Alison is UNESCO Chair for Refugee Integration through Languages and the Arts and Professor of Languages and Intercultural Studies at the University of Glasgow where she co-convenes Glasgow Refugee Asylum and Migration Network.
She is a passionate advocate for refugees and asylum seekers and blends her academic research and teaching with her activism and public work. She has held a long interest in ways in which communities of established and new arrivals can create a joint sense of belonging and joint sense of integration by being involved in creative activities. She first researched this in her PhD in southern Germany after the fall of the Berlin Wall, and during the Balkans war and refugee arrivals from that conflict.

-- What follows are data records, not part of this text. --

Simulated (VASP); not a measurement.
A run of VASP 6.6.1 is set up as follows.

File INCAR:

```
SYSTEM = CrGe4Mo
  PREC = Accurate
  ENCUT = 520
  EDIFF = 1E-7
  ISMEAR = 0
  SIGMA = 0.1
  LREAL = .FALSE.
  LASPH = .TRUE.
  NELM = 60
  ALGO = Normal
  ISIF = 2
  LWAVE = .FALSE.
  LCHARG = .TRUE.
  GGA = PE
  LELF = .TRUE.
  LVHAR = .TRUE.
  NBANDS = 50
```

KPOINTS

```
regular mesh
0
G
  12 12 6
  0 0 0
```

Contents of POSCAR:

After working to establish an International Academic Association for Languages and Intercultural Communication (2000) she turned back to volunteering and became a visitor with Scottish Detainee Visitors (2005), and then a volunteer host with Positive Action in Housing (2007). With Professor Rebecca Kay, in 2009 she established GRAMNet at the University of Glasgow. In 2017 she took up the UNESCO professorship, the first in the world, in Refugee Integration through Languages and the Arts. Here she also partners with the contexts outwith the media ‘hotspots’, where it has been possible for large numbers of refugees to arrive, integrate and live harmoniously and without the fear and xenophobia which has been experienced in recent years in the UK.
She is particularly concerned with the experiences of women and young people, and separated families in the asylum system and in the precarious journeys made to seek safety.
She has worked in many countries worldwide, through many languages, as a leading researcher and has a strong international community experience. She meets the same issues and the same resilience wherever she travels and now engages regularly as a public intellectual with media and policy discussions whilst at the same time being fully committed to living with those who are newly arrived and in need of a place to call home, and call family.
Alison is a member of the Iona Community, a poet and public speaker as well as a public intellectual. She is well known to the advocacy and activist communities working with and alongside new arrivals, refugees and asylum seekers in Scotland.